"speak to us of latency"

PeterWright wrote on 11/23/2004, 12:18 AM
I know latency is something being later than something else, but there are different forms of this, and I sometimes wonder which kind is being referred to .

e.g. after recording, a vocal event may need moving a tad to the left to be back in synch with the backing track

or .. Whilst recording, a singer's voice in input monitor comes back through the headphones a tad after she made the noise.

SO, I'd love to hear from anyone who can describe the forms of latency they have experienced, what may be causing it - software setting? / sound card or system/ ram limitations etc. - and consequently, what the remedies are.

Thanks

Comments

drbam wrote on 11/23/2004, 6:29 AM
The soundcard and related software, the software app itself, driver settings, buffers and your DAW system all can factor into latency. IMO, the biggest latency problem is with overdubbing and this can be avoided completely by using a outboard mixer for monitoring.

drbam
vanblah wrote on 11/23/2004, 7:06 AM
***********e.g. after recording, a vocal event may need moving a tad to the left to be back in synch with the backing track***********

This is a form of latency ... but not what is being addressed when people talk about sound card latency. This is usually performer error and can be adjusted rather easily.

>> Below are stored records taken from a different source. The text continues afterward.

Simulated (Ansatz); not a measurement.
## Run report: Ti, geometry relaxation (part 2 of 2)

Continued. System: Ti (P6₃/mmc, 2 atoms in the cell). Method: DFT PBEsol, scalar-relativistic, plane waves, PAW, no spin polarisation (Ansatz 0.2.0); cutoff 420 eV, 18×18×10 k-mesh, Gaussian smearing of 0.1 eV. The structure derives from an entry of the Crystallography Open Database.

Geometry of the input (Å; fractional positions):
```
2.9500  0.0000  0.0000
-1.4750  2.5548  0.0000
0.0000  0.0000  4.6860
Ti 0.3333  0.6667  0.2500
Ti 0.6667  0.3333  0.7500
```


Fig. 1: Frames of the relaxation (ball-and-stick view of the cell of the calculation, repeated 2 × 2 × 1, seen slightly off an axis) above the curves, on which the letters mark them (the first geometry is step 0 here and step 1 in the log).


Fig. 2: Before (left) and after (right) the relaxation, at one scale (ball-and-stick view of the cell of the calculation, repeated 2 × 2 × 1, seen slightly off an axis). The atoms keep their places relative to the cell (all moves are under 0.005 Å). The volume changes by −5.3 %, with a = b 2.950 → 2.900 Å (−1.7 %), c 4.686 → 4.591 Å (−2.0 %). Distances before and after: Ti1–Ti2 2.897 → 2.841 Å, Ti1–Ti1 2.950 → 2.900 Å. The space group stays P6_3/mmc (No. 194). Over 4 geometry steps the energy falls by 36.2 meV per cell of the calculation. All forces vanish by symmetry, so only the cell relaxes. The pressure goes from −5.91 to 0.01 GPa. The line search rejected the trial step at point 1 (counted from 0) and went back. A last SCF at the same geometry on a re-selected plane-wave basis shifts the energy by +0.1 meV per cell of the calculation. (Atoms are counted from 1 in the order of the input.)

***********or .. Whilst recording, a singer's voice in input monitor comes back through the headphones a tad after she made the noise.***********

Soundcard latency refers to how long after a realtime event occurs the recorded/processed signal comes through the speakers. It is usually measured in milliseconds. It can be a result of many things as drbam pointed out. You'll need to tweak your soundcard settings (if possible) to get the lowest latency with the best performance.